Her detractors are as varied and assorted as the people who support or at least understand and sympathize with her cause. It’s explicable that she counts among her vilifying mass members of the “patriotic” cabal. It surely doesn’t do them any good to applaud her rejection of our current governing system. Who is to provide for their Ferraris, mansions and ship cruises if God forbid, an equitable and God-fearing government is to be instituted? She doesn’t have the blessings of our westernized elite either, not all of it anyway …no no , too die-hard and dark-ages to suit their refined tastes.
What’s beyond me though, and surpasses my humble intellectual capacities is this microscopic but oddly conspicuous group of regular, middle-class Moroccans who lash out at her and her honorable father …words like “bearded bigots”, “obscurantist”, “theocracy”, “Iran” would often come up in their angry rattle. Not that I pretend to be able to elucidate their position, but my risk-taking nature urges me to give it a shot and try to understand what drove them there in the first place.
Let’s recapitulate, may be I am missing something. Abdessalam Yassine is an erudite learned in Shari’ah law as well as the science of the heart .He enjoys a noble lineage all the way up to the prophet Muhammad (pbuh). He set off a double-edged venture: a social one without which a spiritual one is impaired. He believes, based on informed probing of the Quran and the prophet’s tradition (pbuh) that to mend the miseries of this alienated humanity there is only one ultimate resort that is going back to the unspoiled sources. A return to the Creator through intense spiritual practice is mandatory if humans are to recover their lost humanity and do away with the bestial competition that gets them to kill and torment one another.
A great religious adage has it that poverty is synonymous of apostasy .In other words , don’t expect a needy, hungry fellow to hear your genuine and caring plea for a cleansing of the heart and soul, the growling of his stomach is too loud to permit that. Great, now who is in charge of securing a decent material life for that fellow? In an ideal world, that would be the task of the head of state and his people. What if the people up there don’t really care, what if their sole interest is to squander the wealth they straight facedly steal from that poor fellow and throw him crumbs every now and then .that would be unfair, wouldn’t it? What to do then? Yassine suggests we face the head of state with the truth and peacefully ask him to repair what he and his crowd have caused. What if he simply won’t listen? Well, someone should do something…like what? Overthrow the ruler, kill and mutilate …brutally, violently and ruthlessly? …that’s not the prophetic method, is it? Yassine suggests we undermine the system from within. Educate the fellow, tell him he is human, tell him he has rights, he can express his discontentment, tell him it is alright, he can choose… tell him it is about him, it is all about him.

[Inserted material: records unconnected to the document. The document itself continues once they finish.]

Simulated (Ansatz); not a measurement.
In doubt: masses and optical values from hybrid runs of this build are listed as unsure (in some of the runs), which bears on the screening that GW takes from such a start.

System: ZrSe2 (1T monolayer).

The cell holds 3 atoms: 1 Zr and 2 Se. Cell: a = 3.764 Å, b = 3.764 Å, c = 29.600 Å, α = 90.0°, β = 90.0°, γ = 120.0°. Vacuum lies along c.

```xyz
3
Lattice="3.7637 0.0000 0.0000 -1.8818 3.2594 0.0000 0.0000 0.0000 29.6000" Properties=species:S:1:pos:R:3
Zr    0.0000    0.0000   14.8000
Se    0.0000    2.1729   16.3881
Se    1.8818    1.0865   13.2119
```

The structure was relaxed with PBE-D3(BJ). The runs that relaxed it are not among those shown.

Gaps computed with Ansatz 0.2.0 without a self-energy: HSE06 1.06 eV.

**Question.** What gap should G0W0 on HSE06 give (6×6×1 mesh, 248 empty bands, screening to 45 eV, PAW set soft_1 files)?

If this fellow and others like him grow out of their ignorance and despair, the hegemony of the ruling autocrats would lose its base, it will spontaneously collapse. Then the beam of the divine message would be able to cross through, only then the fellow would experience the sweetness of a time spent mentioning and thanking God…no more growling!!
Say!… what if that fellow isn’t that interested in the message you’re presenting, what if he willingly turns his back to you and chooses to wallow in sin and depravity. What would you do? … Impose? Chastise? Imprison? That is not the prophetic method either. Yassine says our message is one of mercy and tolerance. If the fellow is insensible to your approach, it is probably not his fault but yours. How good have you treated him, how well did you present the message to him, what look did you face him with…etc. Good! Now please tell me, what if everything is done right but the fellow still doesn’t want to hear about your values? In this case, says Yassine, he will have to comply with the rules agreed upon by the whole community and give the public space its due; however he will still be free to do what he believes within the borders of his private space.
That’s the gist of Yassine’s message, and his daughter merely reiterates it using her own references and style. …makes sense to me!
Why then, for God’s sake is the fellow, she and her father defend, putting her under such flak. My guess would be, he doesn’t know.
“Oh God forgive my people, they do not know.” A prophet’s saying.